That storyline between Lake, Felix, and Felix’s mom is just one of several plots that show how sweeping a change Love, Victor has made this season. Was that change noticeable, or freeing, as a performer?
Oh, absolutely. That was definitely something the writers were really excited about because they had so much space in the writers’ room to explore certain things. Something that resonates with me that we were able to delve into way more in season two is these insane pressures that we put on first- and second-gen Americans. I’m the granddaughter of Cuban immigrants. So seeing that I was like, “Hell yeah, let’s dive into this more.” And I think we certainly did. James [Martinez] and Ana [Ortiz] do such a good job this season. They are incredible performers.

Theirs was one of my favorite storylines because it illustrated how complicated coming out can be; this season didn’t sanitize that process. I have to imagine that opened up a lot of space for you and your fellow cast members to play, versus delivering the tried and true coming out stories we’ve gotten accustomed to.
There was a lot of room to play. I think I had only one or two scenes with Betsy, but it’s such an honor to work with some really seasoned actors. That is when, as a performer, I felt the most excitement toward just playing — because the scenes that I do have with her, one of them is very joyful and the other is just … not.

When she breaks the plates, there was nothing in the script about Lake getting emotional in that moment. But her performance was just so good I couldn’t help but get really sad and emotional. I think they chose one of the takes where Lake is a little bit more emotional because just watching her performance was utterly heartbreaking in every way. That was really fun; being able to play with characters that weren’t around in the first season was super exciting.

I want to talk about Lake’s choice to “defy” Felix, who asks her to keep the state of his mother’s mental health a secret, and ask her mother for help. How do you think that speaks to her character?
I think that Lake was always really strong-willed, even in the first season when it comes to her friendship with Mia. She’s always there, always ready to stand up for other people. Even in the first season, when she’s less confident, she’s willing to do that. In season two, she’s more confident in herself, and thus able to exercise these skills of standing up for other people more. In a way, that’s what she’s doing with Felix.

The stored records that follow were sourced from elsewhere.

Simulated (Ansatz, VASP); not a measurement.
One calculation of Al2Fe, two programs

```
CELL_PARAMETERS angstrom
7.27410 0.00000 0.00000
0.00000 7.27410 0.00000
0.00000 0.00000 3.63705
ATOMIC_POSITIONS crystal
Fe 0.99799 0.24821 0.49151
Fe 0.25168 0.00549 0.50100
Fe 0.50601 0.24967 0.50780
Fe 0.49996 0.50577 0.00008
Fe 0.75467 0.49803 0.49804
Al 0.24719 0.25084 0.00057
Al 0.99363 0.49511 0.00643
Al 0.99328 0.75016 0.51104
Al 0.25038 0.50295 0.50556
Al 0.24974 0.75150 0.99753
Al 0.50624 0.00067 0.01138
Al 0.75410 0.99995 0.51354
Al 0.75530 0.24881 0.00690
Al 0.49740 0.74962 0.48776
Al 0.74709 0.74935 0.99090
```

I’ve seen a lot of mixed opinions [about her choice] on Twitter, which is fascinating, but a lot of us in the cast are in our twenties. I forget sometimes that I’m watching a show about 16-year-olds; Lake, as a minor, what else is she going to do? She’s going to tell her mom, you know what I mean? Telling her mother something is not a violation of anyone’s trust, I don’t think, especially as a minor, and given the situation that her boyfriend, who she loves, is in. Felix is her first love, so she’s protective; she cares. And the aftermath of telling her mom was, I’m sure, a little different to what Lake imagined. It was hard for everyone, but ultimately it all worked out.

I am constantly in awe at the lines the writers give you, like the very specific Ford v Ferrari joke she makes this season. You mentioned getting some input on Lake as a character; do you get involved in advising about specific lines she would or wouldn’t say?
Marcos [Luevanos, one of our executive producers] has said to me he puts a lot of himself in Lake and I love that. Marcos and I are really good friends now, so we’re able to talk about certain things that I would like to happen. But in terms of the comedic loveliness that is Lake, a lot of that is Marcos’s wonderful talent. I don’t know if it was cut, but there was this moment where Felix references that he’s been watching me on Instagram sing or lip-sync to ABBA, and Marcos put that in because I think I put on my “close friends” stories on Instagram this crazy lip sync extravaganza to ABBA. He put that in.

What’s funny is, Lake and I fundamentally are very different people. She thinks about certain things that I don’t think about, and vice versa. She is very much, I think, a kid of the 2010s, and I’m not. But in terms of whatever righteousness Lake has, I think we share that; whatever love of pop culture Lake has, I also have that as well. So I love getting those jokes and stuff because not only do they feel like something that I would say with my friends, but they feel like what Marcos would say and what a lot of my friends would say.

There’s this wink that we get in the finale, that there may be some romance blossoming between you and a female-presenting character. If the show gets picked up for a third season, now that you’ve spent two full seasons playing her, where would you be interested in seeing Lake go?
Here’s the thing: It’s always been there. In season one, Lake makes several comments about Mia and her attractiveness, joking about how if Victor doesn’t want to sleep with her, she would. So it’s always been there! I don’t even think Lake is necessarily … I don’t think it’s something she’s even questioning. [A long pause.] I think Lake and I share the same outlook, which is: If it’s hot, it’s hot, and if someone is intriguing you, go for it. I really hope that we get to delve into that for season three. I really want to, and I’ve seen that a lot of people on Twitter also agree.

Even if it was something that she recently discovered about herself, I don’t think she would need time to process that. I think if she feels chemistry with someone, she wants to run after it. I already personally think she’s processed whatever she has to process. I hope that’s the case.

This interview has been edited and condensed.